I have an array of hashes, let's say

arr = [
  {:country=>"Portugal", :rating=>"Great", :rating2=>"Average", :city1=>"Lisbon", :city2=>"Porto"},
  {:country=>"USA", :rating=>"Good", :rating2=>"Great", :city1=>"NYC", :city2=>"Birmingham"},
  {:country=>"UK", :rating=>"Dismal", :rating2=>"Poor", :city1=>"Birmingham", :city2=>"London"}
]

I'm trying to check through this array for key:value matches between hashes based on the linked columns ( rating1 / rating2 , city1 / city2 ) and give the matches an id as a new key:value pair. I also trying to search for multiple search terms.

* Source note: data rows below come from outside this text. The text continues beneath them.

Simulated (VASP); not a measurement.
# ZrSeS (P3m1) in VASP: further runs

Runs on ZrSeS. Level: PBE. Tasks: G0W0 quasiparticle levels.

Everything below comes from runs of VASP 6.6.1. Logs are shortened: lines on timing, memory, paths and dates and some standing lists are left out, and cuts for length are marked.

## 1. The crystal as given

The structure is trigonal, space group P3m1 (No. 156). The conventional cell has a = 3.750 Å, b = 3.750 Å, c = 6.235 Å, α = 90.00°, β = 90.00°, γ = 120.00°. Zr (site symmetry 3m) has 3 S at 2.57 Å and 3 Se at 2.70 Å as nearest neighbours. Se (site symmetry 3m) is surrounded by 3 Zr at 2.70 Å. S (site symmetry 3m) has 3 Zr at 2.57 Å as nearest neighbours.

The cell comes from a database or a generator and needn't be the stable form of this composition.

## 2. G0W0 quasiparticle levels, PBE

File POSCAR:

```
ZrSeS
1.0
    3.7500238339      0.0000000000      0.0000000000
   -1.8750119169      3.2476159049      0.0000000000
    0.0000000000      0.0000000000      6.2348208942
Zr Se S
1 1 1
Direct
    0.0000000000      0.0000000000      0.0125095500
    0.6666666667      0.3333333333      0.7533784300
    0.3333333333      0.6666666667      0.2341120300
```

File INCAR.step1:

Eg if searching for "city", it should return:

{:country=>"Portugal", :rating=>"Great", :rating2=>"Average", :city1=>"Lisbon", :city2=>"Porto", :match=>"0"},

{:country=>"USA", :rating=>"Good", :rating2=>"Great", :city1=>"NYC", :city2=>"Birmingham", :match=>"1"},

{:country=>"UK", :rating=>"Dismal", :rating2=>"Poor", :city1=>"Birmingham", :city2=>"London", :match=>"1"}

If searching for "city" and "rating" together, it should return:

{:country=>"Portugal", :rating=>"Great", :rating2=>"Average", :city1=>"Lisbon", :city2=>"Porto", :match=>"1"},

{:country=>"USA", :rating=>"Good", :rating2=>"Great", :city1=>"NYC", :city2=>"Birmingham", :match=>"1"},

{:country=>"UK", :rating=>"Dismal", :rating2=>"Poor", :city1=>"Birmingham", :city2=>"London", :match=>"1"}

(Because Portugal's rating1 matches with USAs rating2 , and USA's city2 matches with UK's city1 )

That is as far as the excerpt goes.